No less an eminence than Alan Greenspan, chairman of the US Federal Reserve Board, has started to emphasise the importance of creativity and the higher skills of civilisation. In a speech to this year's graduating class of students at Harvard University, he opined: "Viewing a great painting or listening to a profoundly moving piano concerto produces a sense of intellectual joy that is satisfying in and of itself. But, arguably, it also enhances and reinforces the conceptual processes so essential to innovation."
He was spelling out the merits of the classical liberal education to which his audience had successfully subjected themselves. That, rather than vocational training with narrow horizons, is what post-industrial societies must ensure their schools deliver. But what about all those would-be businessmen and women who have put themselves through the higher- level vocational training of accountancy and business qualifications?
The London International Festival of Theatre (Lift) has one answer. It has started a business-arts forum in which senior managers meet with young theatre groups. Julia Rowntree, its organiser, argues that the theatre's traditional role as a place for all sorts of people to come together and be challenged in their ideas and emotions makes the forum a powerful vehicle for prodding managers into creativity. Piers Ibbotson, director of the Royal Shakespeare Company, recently told the London Business School much the same thing. Running a complex organism like a business was similar to the experience of rehearsal, he said.
Theatre is a compelling model for wealth-creators. It demands ensemble working as much as individual genius, encourages in its participants flexibility of character, and fosters powers of imaginative understanding. In the modern globalised world, business executives need to be able to make cultural leaps to operate in countries across the world. What makes it easier to do business in Asia - an accountancy degree, or some cross- cultural experience? That's a trick question; the answer is both.

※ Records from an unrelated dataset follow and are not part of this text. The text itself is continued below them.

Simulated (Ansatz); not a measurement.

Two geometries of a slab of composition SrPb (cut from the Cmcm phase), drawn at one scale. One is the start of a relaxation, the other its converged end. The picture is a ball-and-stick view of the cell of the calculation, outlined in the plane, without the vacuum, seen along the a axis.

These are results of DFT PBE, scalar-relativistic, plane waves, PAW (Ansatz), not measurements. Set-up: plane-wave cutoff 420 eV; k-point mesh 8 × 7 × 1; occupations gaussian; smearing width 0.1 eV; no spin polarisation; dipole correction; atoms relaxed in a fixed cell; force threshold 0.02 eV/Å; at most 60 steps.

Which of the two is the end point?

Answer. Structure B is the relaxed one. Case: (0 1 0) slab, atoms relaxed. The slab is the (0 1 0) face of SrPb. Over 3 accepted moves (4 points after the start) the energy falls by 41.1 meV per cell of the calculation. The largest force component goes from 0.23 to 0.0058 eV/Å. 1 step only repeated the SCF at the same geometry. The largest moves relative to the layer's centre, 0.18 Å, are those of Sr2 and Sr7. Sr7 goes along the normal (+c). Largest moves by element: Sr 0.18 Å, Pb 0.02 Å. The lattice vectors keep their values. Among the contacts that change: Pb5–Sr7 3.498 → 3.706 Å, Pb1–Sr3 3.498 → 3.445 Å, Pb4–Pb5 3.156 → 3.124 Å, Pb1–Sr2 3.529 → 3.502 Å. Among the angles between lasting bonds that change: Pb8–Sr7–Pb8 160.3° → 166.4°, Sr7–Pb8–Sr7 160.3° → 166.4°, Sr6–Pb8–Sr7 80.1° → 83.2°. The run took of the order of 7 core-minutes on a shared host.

There has always been a need for creative skills, and it has always been the case that some of the best entrepreneurs have not had conventional business training. But it is more important now, when the way economic value is created is changing so much. Information technologies have altered the wealth-creation process fundamentally, by putting a much greater premium on higher-order cognitive skills, on the manipulation of symbols and on ideas and emotions. IT has made creativity the principal component in wealth-creation.
Economic success also depends increasingly on other strengths in a society. Economists and sociologists call it social capital, the jargon for a healthy and vibrant civil society. The legal system, traditions of tolerance and quality of schooling are part of that. So, too, are the arts; thriving business depends on the theatre in more ways than one.